SDIOv1/SDMMCv1 hangs system forever on transfer error Topic is solved

Report here problems in any of ChibiOS components. This forum is NOT for support.
tpw_rules
Posts: 6
Joined: Wed Nov 12, 2025 4:35 am
Been thanked: 3 times

SDIOv1/SDMMCv1 hangs system forever on transfer error  Topic is solved

Postby tpw_rules » Sat Nov 15, 2025 8:42 pm

Using the ArduPilot project ChibiOS fork on an STM32F765 based Pixhawk 4 Mini flight controller and an SD card prone to errors (in this case created by mechanical vibration), the SDMMCv1 peripheral can signal a CRC error in the middle of a transfer.

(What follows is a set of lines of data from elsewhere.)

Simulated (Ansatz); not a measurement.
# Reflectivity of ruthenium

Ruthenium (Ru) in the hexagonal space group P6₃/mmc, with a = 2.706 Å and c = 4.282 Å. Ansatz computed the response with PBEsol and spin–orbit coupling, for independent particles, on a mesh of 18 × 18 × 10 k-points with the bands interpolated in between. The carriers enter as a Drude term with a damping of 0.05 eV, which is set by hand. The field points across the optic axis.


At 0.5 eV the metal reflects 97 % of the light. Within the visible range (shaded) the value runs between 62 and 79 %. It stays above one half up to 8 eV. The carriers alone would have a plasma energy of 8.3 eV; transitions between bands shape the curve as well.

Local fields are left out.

If this happens, the peripheral no longer is transferring bytes, so the DMA can never complete and the processor hangs forever here: https://github.com/ChibiOS/ChibiOS/blob ... lld.c#L289 . Only a watchdog reset can recover the system.

I did some additional investigation:
* SDIOv1 is vulnerable to the same problem (it is the only other driver that uses the dmaWaitCompletion function anyway?).
* SDMMCv2 is not vulnerable as it stops DMA unconditionally (SDMMCv1 cannot as the DMA is external and therefore we can't know it's complete by the time the DATAEND interrupt is taken, unlike SDMMCv2 where the reference manual says this is known).

I therefore propose the following patches (attached in one file):
* Unlock the system as soon as possible to avoid a complete hang, instead only hang the calling thread.
* Only wait for DMA completion on the success case defined in the reference manual (note the special check required by the reference manual for a late error). This should only be needed on the read path anyway but I did not want to complicate the patch too much. We properly shut down the DMA in sdc_lld_error_cleanup so no additional code is needed.
* Also turn on interrupts for an undocumented status bit to avoid cases where no other status bits get asserted after a read and the driver sleeps forever.

With these patches I can now repeatedly vibrate the SD card and cause dozens of disconnections/re-connections without hanging the thread or the system. If you are happy with the proposed patches, I can also port them and test them on the SDIOv1 driver.
Attachments
chibios-sdmmcv1-fixes-2025-11-15.patch.zip
(1.98 KiB) Downloaded 34 times

tpw_rules
Posts: 6
Joined: Wed Nov 12, 2025 4:35 am
Been thanked: 3 times

Re: SDIOv1/SDMMCv1 hangs system forever on transfer error

Postby tpw_rules » Sun Nov 30, 2025 6:11 pm

I have updated the SDMMCv1 patches to take the start bit error detection logic from SDIOv1. It turns out that is the mysterious reserved status bit I saw asserted sometimes. I don't know why the reference manual documents it as reserved.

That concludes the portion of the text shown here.